Migrations
This page shows how to migrate an existing signac workspace when an action's state point schema changes.
In grubicy, downstream jobs store the upstream job id in their own state point (via
deps.sp_key, default parent_action). When you change an upstream action's state
point, job ids can change, so those downstream pointers must be rewritten.
grubicy migrations are two-phase:
migrate-plan: compute old -> new ids/state points and detect collisions.migrate-apply: mutate state points (and copy workspaces if needed), then cascade pointer rewrites downstream, with progress logging for resume.
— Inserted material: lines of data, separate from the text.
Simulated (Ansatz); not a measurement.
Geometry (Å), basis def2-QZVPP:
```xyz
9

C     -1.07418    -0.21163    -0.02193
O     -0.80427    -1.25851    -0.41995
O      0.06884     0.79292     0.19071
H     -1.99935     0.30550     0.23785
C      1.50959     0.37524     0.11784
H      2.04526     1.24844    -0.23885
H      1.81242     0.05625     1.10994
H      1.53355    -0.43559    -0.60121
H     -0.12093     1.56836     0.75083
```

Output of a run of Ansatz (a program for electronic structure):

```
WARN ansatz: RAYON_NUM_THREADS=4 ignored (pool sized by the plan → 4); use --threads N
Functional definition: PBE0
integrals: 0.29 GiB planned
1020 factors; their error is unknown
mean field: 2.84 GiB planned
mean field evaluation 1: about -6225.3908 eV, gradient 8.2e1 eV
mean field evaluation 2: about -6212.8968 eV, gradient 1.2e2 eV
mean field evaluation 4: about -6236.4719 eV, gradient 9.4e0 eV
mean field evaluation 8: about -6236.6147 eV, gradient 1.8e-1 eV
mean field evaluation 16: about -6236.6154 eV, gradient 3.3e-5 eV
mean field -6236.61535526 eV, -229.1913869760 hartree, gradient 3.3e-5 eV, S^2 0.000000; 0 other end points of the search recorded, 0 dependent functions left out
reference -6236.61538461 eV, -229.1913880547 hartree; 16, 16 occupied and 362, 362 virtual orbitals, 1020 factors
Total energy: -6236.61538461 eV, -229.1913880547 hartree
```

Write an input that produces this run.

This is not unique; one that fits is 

Worked example: add a defaulted key to an upstream action
Scenario: you want to add a new key b to the s1 action, defaulting to 0 for all
existing s1 jobs.
1) Before: pipeline spec
Your pipeline.toml might look like:
[[actions]]
name = "s1"
sp_keys = ["p1"]
[[experiment]]
[experiment.s1]
p1 = 1
2) Create a plan
From the signac project directory:
grubicy migrate-plan pipeline.toml s1 --setdefault b=0
This writes a plan under .pipeline_migrations/ (for example
.pipeline_migrations/plan_s1_YYYYmmddTHHMMSS.json).
If your config is TOML, migrate-plan also updates pipeline.toml to include the
new key in:
- the action's
sp_keys - each experiment's
[experiment.s1]block (only if it already exists) when the key is missing
If your config is not TOML, you must update it manually.
3) Inspect the plan (optional)
You can view the plan by running migrate-apply in --dry-run mode:
grubicy migrate-apply pipeline.toml s1 --dry-run
--dry-run prints the plan JSON (it does not change the workspace).
To use a specific plan file (instead of the latest one), pass --plan:
grubicy migrate-apply pipeline.toml s1 --plan .pipeline_migrations/plan_s1_YYYYmmddTHHMMSS.json --dry-run
4) Apply the migration
grubicy migrate-apply pipeline.toml s1
What happens during apply:
s1jobs get updated state points (here:bis added if missing).- If an
s1job id changes, its workspace directory is copied to the new job id. - All downstream actions are scanned in topological order; any parent pointer state point keys that reference an old id are rewritten to the new id.
- Progress is written under
.pipeline_migrations/run_s1_YYYYmmddTHHMMSS/progress.jsonso you can resume after interruptions.
After applying, it is usually a good idea to regenerate your row workflow:
grubicy render-row pipeline.toml --output workflow.toml
Collisions
With the currently supported CLI migration transform (--setdefault, which only adds
new keys and does not overwrite existing values), collisions are not expected: adding
a key preserves the existing distinctions between jobs.
grubicy still performs collision detection as a safety check, but if you are only
using migrate-plan ... --setdefault ..., you should treat collisions as an
unexpected sign that the workspace already contains inconsistent/duplicate state
points for that action.
Resume and locking
migrate-apply is restartable by default. If interrupted, rerun the same command and
it will resume from the progress log. Use --no-resume to force a fresh run.
To prevent concurrent migrations, apply uses a lock file .pipeline_lock in the
project directory. If you get a lock error, ensure no other migration is running. If
the lock is stale (e.g. after a crash), remove .pipeline_lock and rerun.
Tips
- Prefer migrating upstream actions first (roots), then downstream, to keep pointer rewrites simple.
- Run
grubicy status pipeline.tomlafter a migration to see which jobs are missing declared products. - Keep
.pipeline_migrations/in your project directory; it contains the plan and the apply progress logs used for audit and resume.